English settlers established the town of Dorchester in 1630; it extended all the way to Rhode Island. The Ashmont Hill area remained farmland until the mid-1800s; a farmhouse on the site of the present Codman Square library was occupied by General Henry Knox in 1784, and later on Daniel Webster lived there for a time.


By 1850 the Honorable John Welles had acquired a large tract that included Ashmont Hill; in 1872, two years after Dorchester was annexed to Boston, his grandson and heir, George Derby Welles, had a subdivision plan drawn up for “Welles Hill,” which included Alban, Ocean, Welles, Roslin, Harley and Walton streets. Other streets in the neighborhood were added soon thereafter. As in other parts of Dorchester, development on Ashmont Hill was spurred by the construction of the Old Colony Railroad, with a station in Peabody Square, and then by the expansion of streetcar lines to downtown Boston.


From the 1870s until World War I, affluent businessmen, lawyers, physicians, educators, architects, and artists built houses here. Since then, successive generations of residents, from all heritages and all walks of life, have made their homes in the exceptional dwellings these earlier residents left as their legacy.



Notable Residents


Ashmont Hill residents over the years have been as distinguished and varied as the houses. Important architects including Edwin J. Lewis and Harrison Atwood designed many of the houses; Atwood designed his own on Alban Street.

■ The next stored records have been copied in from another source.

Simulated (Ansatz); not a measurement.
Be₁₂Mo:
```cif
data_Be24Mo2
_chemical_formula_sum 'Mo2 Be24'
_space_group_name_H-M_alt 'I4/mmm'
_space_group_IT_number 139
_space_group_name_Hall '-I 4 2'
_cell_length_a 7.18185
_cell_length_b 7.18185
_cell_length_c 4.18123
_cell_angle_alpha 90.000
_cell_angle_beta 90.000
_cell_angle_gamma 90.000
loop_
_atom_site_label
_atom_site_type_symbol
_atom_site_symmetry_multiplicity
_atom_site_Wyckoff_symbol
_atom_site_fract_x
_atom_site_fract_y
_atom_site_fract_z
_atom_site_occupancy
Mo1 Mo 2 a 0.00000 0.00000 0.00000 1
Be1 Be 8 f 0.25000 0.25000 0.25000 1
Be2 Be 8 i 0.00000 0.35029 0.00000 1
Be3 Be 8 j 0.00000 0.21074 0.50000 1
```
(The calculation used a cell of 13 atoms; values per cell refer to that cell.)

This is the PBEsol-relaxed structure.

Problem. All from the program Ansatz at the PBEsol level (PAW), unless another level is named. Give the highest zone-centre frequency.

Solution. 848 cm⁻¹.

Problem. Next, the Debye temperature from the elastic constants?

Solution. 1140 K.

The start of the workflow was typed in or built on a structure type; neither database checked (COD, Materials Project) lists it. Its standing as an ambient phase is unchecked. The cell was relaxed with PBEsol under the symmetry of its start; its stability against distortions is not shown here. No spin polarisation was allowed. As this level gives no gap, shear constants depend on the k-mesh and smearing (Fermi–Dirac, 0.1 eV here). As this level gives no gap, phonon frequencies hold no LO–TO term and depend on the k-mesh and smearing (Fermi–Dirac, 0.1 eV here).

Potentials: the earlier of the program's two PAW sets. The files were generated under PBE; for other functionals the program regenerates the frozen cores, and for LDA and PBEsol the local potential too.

American Impressionist Edmund Tarbell, photographer Chansonetta Stanley Emmons (whose brothers invented the Stanley Steamer), and painter Frank Shapleigh all lived here, as did Boston educator Jeremiah Burke.


Boston Mayor John “Honey Fitz” Fitzgerald and his family occupied a mansion at Welles and Harley Street (which burned in 1938), from which his daughter Rose was married to one Joseph Kennedy.